Debt crisis: Asian shares edge up on eurozone bank relief
ASIAN shares rose on Monday with sentiment brightening at the start of the third quarter after European leaders agreed to shore up the region's troubled banks, but the euro gave up some of its gains amid concerns that the debt crisis is still far from over.
MSCI's broadest index of Asia-Pacific shares outside Japan added 0.5 percent, after soaring 2.7 percent on Friday for its biggest one-day rise in more than six months. The MSCI Asia ex-Japan share index ended April-June down 7.4 percent, after rising for the previous two quarters.
European shares were likely to mostly rise marginally, with spreadbetters predicting that region's major markets would open up as much as 0.3 percent. U.S. stock futures were down 0.2 percent.
Japan's Nikkei average trimmed early gains to stand up 0.4 percent, but kept above the key 9,000 level, which it reclaimed on Friday for the first time in 7 weeks.
Strong short-covering spearheaded Friday's broad-based rally as market players who had not expected European leaders to strike any fresh deals scrambled to cover negative bets, and fund managers remained cautious of the sustainability of "risk-on" momentum.

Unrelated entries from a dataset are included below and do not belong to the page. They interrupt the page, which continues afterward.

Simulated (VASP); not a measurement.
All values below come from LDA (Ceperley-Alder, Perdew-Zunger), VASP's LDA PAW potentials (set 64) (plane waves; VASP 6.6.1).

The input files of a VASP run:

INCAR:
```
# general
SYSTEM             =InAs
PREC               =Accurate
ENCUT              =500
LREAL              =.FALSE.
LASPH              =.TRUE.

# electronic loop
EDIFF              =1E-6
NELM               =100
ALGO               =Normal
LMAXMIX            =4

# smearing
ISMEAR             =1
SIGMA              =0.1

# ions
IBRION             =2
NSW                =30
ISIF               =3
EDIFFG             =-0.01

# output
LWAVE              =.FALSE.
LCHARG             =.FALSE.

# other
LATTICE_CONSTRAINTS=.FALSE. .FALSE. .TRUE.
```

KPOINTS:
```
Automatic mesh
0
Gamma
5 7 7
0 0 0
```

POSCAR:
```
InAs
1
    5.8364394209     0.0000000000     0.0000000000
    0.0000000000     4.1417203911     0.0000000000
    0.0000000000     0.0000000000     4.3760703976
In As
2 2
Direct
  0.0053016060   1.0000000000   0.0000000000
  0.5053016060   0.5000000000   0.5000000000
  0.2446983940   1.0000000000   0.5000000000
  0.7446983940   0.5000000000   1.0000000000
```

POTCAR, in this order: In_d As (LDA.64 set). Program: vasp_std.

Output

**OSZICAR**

"Even though markets went up significantly on Friday night, we are still fairly cautious as to whether that's a sustainable move, given that the announcements from the summit were probably better than the actual detail of what's been delivered," said Andrew Pease, Sydney-based chief investment strategist at Russell Investments Asia Pacific.
The euro fell 0.3 percent to $1.2627, after spiking 1.7 percent against the dollar to a high of $1.2693 on Friday, its biggest one-day jump in eight months.
"Their agreement offered a direction but details are yet to be worked out, and that will limit the euro's upside," said Yuji Saito, director of foreign exchange at Credit Agricole Bank in Tokyo. "Still, with concerns over the euro zone's debt crisis easing for now, the focus this week turns to U.S. data, including the monthly jobs report."
The dollar eased 0.1 percent to 79.76, after a closely watched Bank of Japan survey on Monday showed big Japanese manufacturers' sentiment improved in the second quarter from the previous quarter.
FUNDING CAPACITY CONCERNS
Euro zone leaders agreed on Friday to let their rescue fund inject aid directly into stricken banks from next year and intervene on bond markets to support troubled member states.
The step relieved credit market strains that had threatened to force struggling Spain into seeking an international bailout, pushing Spanish and Italian debt yields sharply lower.
European Union leaders also pledged to create a single banking supervisor based around the European Central Bank in a landmark first step towards a European banking union.
But Russell Investments' Pease and others were less than convinced that the agreement would be implemented smoothly, paying particular attention to the size of rescue funds which they see as insufficient to bail out needy member states.
"There's still a long way to go and the sorts of things that we would need to make us confident that Europe is no longer a huge hindrance on markets is a credible plan to provide a liquidity backstop for sovereigns and a big enough fund to convincingly recapitalise banks across the region," Pease said.
The EU's joint statement said that the euro zone's temporary EFSF and permanent ESM rescue funds would be used "in a flexible and efficient manner in order to stabilise markets" to support countries that comply with EU budget policy recommendations.
"In theory if these funds were sufficiently capitalised there would be cause for celebration. Unfortunately, they are not sufficiently capitalised and therefore their is no cause for celebration," said Jeff Sica, president of SICA Wealth Management, which manages more than $1 billion in client assets, real estate and private equity holdings.
"The irony of this ... is that those intended to fund it are the very ones who need it."
EUROPE, US PMI
U.S. crude fell more than $1 or 1.3 percent to $83.90 a barrel, after shooting up $7.27 on Friday, the fourth largest daily gain in dollar terms since the contracts were launched. Brent shed more than $1, falling 1.5 percent at $96.35 after posting its biggest one-day rise since April 2009 on Friday with a rise of more than $6.
Oil futures were hit by data over the weekend showing China's government purchasing managers' index fell to 50.2 in June to a seven-month low, suggesting growth in manufacturing sector activity at big, state-backed firms was close to stalling. Shrinking new orders and the steepest fall in export orders since December pointed to no immediate pick-up for the world's second-biggest economy.
"Chinese data is one of the contributors to the softer turn this Monday, but I think the oil market has had time to think about the implication of the EU deal over the weekend and is reacting now," said Ric Spooner, chief market analyst at CMC Markets.
A private sector survey showed on Monday that China's factory activity at smaller, private-sector companies also shrank in June at the fastest pace in seven months as new export orders tumbled to depths last seen in March 2009.
Later on Monday, purchasing managers' data is due to be released from Europe and the United States, as well as India.
Asian credit markets firmed, pushing the spread on the iTraxx Asia ex-Japan investment-grade index narrower by 3 basis points.